17.4 Sections of sheaves of modules
Let (X, \mathcal{O}_ X) be a ringed space. Let \mathcal{F} be a sheaf of \mathcal{O}_ X-modules. Let s \in \Gamma (X, \mathcal{F}) = \mathcal{F}(X) be a global section. There is a unique map of \mathcal{O}_ X-modules
\mathcal{O}_ X \longrightarrow \mathcal{F}, \ f \longmapsto fs
associated to s. The notation above signifies that a local section f of \mathcal{O}_ X, i.e., a section f over some open U, is mapped to the multiplication of f with the restriction of s to U. Conversely, any map \varphi : \mathcal{O}_ X \to \mathcal{F} gives rise to a section s = \varphi (1) such that \varphi is the morphism associated to s.

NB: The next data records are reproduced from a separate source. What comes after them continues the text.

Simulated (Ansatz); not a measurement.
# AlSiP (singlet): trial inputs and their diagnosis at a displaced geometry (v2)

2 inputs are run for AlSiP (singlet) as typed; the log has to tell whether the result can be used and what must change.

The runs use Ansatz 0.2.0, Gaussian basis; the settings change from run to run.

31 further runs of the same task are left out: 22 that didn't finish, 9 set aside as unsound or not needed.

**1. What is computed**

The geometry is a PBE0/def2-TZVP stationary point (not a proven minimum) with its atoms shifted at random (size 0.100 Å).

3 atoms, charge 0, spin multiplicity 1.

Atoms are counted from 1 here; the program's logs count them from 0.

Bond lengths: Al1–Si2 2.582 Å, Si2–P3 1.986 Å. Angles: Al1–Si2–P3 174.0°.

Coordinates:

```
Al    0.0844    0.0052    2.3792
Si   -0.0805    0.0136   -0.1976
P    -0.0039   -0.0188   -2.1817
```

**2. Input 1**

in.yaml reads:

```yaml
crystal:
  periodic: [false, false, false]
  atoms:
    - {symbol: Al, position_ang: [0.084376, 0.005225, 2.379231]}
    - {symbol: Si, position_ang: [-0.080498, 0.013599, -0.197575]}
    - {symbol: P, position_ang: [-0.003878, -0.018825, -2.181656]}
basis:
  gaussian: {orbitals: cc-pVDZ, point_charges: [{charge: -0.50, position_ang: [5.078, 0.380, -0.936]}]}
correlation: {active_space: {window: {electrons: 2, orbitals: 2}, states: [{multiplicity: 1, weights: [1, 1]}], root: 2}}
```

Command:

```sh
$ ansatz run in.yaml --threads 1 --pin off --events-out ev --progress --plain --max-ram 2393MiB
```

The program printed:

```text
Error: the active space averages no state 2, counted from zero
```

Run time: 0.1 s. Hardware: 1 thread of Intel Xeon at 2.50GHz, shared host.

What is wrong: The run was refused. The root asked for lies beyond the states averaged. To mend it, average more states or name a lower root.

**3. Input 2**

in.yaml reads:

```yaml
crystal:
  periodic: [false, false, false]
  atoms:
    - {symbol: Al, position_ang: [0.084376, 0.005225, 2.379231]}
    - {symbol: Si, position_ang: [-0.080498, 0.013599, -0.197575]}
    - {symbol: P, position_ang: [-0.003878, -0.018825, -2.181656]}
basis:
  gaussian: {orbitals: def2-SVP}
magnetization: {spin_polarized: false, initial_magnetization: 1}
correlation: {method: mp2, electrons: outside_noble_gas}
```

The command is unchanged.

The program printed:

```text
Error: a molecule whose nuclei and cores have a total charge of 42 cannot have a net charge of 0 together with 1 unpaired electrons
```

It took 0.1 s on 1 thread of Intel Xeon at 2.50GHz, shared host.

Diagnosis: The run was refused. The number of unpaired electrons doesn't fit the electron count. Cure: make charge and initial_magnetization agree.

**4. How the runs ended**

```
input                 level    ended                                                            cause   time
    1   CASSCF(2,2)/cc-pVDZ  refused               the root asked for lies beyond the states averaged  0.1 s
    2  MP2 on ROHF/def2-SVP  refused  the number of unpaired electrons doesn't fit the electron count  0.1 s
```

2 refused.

Definition 17.4.1. Let (X, \mathcal{O}_ X) be a ringed space. Let \mathcal{F} be a sheaf of \mathcal{O}_ X-modules. We say that \mathcal{F} is generated by global sections if there exist a set I, and global sections s_ i \in \Gamma (X, \mathcal{F}), i \in I such that the map
\bigoplus \nolimits _{i \in I} \mathcal{O}_ X \longrightarrow \mathcal{F}
which is the map associated to s_ i on the summand corresponding to i, is surjective. In this case we say that the sections s_ i generate \mathcal{F}.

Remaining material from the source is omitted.